The money is a crucial element of the district's so-called "transformation project," a push by the nation's third-largest school system to cut high-school dropout rates and improve the fortunes of students who do go on to college.
The $21 million figure is the second-largest total that Microsoft Chairman Bill Gates' foundation has awarded in a single grant to a school district. In 2000, the Gates Foundation awarded $26 million to the Seattle Public Schools.
"The impact of this grant will be long-lasting," Mayor Richard Daley said April 17 in an announcement at Crane High School, one of 14 high schools that initially will be targeted for a new core curriculum. The district has 93 high schools in all.
Only 54 percent of freshmen in the district eventually receive a high school diploma, and many who make it to college require remedial classes to catch up, a study by the Consortium on Chicago School Research at the University of Chicago found.
Often, too little attention is given to providing students with a rigorous curriculum, leading to poor preparedness for college and high dropout rates, said Tom Vander Ark, executive director of education for the Gates Foundation.
A primary goal of the grant is to align the district's curriculum from school to school. One problem with Chicago's current approach is that, from high school to high school, and even from grade to grade within high schools, students encounter different textbooks, standards, and systems of assessment. These different curricula often overlap or leave out key elements from one grade to the next, officials said.
Each school to benefit from the grant will choose from among two or three carefully researched instructional programs in English, math, and science. Each program will combine print and electronic resources to engage, stimulate, and challenge students, officials said. For instance, schools will be able to choose either Agile Mind or Carnegie Learning's Cognitive Tutor for their math curriculum.
These curricula will be aligned, officials said, so that if a student completes ninth grade using Agile Mind in one school, then transfers to another school using Cognitive Tutor, he or she will still be at the same point in the curriculum, even though the instructional strategies for each program might differ.
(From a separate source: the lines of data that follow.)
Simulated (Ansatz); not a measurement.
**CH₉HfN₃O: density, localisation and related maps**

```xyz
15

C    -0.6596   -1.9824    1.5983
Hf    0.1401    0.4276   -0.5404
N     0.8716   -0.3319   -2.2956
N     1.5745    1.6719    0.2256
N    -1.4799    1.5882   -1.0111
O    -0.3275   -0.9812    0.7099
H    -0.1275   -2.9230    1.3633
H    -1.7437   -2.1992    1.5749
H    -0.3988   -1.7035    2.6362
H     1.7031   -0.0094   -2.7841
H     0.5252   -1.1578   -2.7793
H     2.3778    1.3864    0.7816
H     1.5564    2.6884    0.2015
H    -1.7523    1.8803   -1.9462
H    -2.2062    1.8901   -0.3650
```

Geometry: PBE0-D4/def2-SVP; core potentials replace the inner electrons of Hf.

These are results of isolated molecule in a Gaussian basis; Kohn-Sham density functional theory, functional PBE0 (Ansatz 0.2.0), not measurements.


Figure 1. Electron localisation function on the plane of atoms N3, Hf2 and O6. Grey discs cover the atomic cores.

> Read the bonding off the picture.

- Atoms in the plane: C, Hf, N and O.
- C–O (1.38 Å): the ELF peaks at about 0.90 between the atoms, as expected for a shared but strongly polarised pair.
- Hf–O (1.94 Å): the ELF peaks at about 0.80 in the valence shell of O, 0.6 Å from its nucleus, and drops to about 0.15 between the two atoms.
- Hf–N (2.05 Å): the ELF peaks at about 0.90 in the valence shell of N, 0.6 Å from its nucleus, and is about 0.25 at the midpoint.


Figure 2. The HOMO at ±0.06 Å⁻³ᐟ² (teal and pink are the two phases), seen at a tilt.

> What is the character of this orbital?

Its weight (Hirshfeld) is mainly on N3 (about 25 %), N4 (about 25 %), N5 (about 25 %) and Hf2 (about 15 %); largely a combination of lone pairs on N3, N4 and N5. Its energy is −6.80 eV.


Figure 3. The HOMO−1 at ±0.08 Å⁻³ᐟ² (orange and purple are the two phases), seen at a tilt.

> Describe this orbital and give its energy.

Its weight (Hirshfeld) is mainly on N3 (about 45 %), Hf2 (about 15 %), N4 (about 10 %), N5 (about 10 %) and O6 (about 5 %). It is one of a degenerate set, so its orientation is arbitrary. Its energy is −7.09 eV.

Professional development is another important part of the initiative. Instead of offering vague, general training, all professional development will focus on deploying the instructional strategies of each curriculum program in question, officials said.
In addition "every teacher in this program will have a laptop [with an] internet connection," said Angus Mairs, assistant director for the district's Office of Planning and Development. Getting laptops into the hands of teachers, and "allowing them to experiment," is the starting point for leveraging technology in the classroom, he said.